Only goodness and faithful love will pursue me all the days of my life, and I dwell in the house of the LORD as long as I live. Psalm 23:6
David wrote this psalm not early in life as we so often image, but he wrote it towards the end of his life. Which means that David is reflecting back on how God has been a good shepherd to him, and is pointing out to us how God can be our good shepherd also.
The verb “pursue” is commonly used for attackers, but here the Lord’s “goodness and faithful love” (referring to covenant benefits) are personified as the ones who chased David throughout his life. “As long as I live” represents the Hebrew “for the length of days”. This is equivalent to the parallel “all the days of my life”. Though some translate this as “forever”, it is nowhere else used that way but always refers to one’s earthly life. “Dwell” (Hb yashav) is similar to the word for “return” (Hb shuv), in this verbal form, it differs only in the vowels. It is possible that the request is to return to the sanctuary of the Lord throughout one’s life, although the preposition “in” argues for the idea of “dwell”.

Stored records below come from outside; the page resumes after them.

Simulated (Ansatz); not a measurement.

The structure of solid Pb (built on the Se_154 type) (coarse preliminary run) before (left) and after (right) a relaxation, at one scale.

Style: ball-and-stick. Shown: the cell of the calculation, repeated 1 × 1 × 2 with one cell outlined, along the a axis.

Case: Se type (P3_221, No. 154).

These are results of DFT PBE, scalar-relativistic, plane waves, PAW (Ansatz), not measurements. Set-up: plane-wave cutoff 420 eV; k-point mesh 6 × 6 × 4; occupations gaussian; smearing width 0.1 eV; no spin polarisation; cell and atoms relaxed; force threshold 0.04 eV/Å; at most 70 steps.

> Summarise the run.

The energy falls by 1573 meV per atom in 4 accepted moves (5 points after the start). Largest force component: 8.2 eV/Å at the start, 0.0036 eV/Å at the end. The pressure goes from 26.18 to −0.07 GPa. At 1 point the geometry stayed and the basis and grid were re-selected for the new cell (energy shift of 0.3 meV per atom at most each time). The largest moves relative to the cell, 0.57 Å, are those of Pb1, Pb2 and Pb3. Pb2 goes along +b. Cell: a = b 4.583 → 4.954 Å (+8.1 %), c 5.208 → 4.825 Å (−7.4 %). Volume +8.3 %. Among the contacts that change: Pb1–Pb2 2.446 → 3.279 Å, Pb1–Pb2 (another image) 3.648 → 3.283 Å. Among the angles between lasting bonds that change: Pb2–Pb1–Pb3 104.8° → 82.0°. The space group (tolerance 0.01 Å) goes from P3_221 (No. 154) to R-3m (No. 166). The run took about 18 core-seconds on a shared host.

Either way you choose to interrupt the word “dwell” or the phrase “all the day of my life” and “as long as I live” David is telling us something even more important. David is telling us that we our only a temporary residence or a guest living in this world. That is why he wrote “I dwell in the house of the LORD as long as I live”. To David the “house of the LORD” was the temple in Jerusalem, which was a man made structure that was not going to last forever. And to us the “house of the LORD” is our physical bodies, which are designed to not last forever. David was pointing out that his true home was not a temporary structure not made to last forever, but his true home was with God in a place that will last forever and with a body that will last forever. And the same is true for us today. The sooner we realize that this world is not our home, that we have “citizenship” elsewhere making us “ambassadors”, and that these physical bodies that we worry and fret over are just a temporary housing for us while we are living in this world as guests.
David knew he was going to a better place when his time “dwelling in the house of the LORD” was done here on earth. And how did David know this? He knew this because he had put his faith and trust in his Lord and his God for most of his life. And the same hold true for you. If you place your faith and trust in God, then you too will receive the promise of a better place when your temporary residency here on earth is at an end. And the way you do that is very simple and very easy. Pray this simple prayer:
Dear God, I know that my sin has separated me from you. Thank you that Jesus Christ died in my place. I ask Jesus to forgive my sin and to come into my life. Please begin to direct my life. Thank you for giving me eternal life. In Jesus’ name, Amen.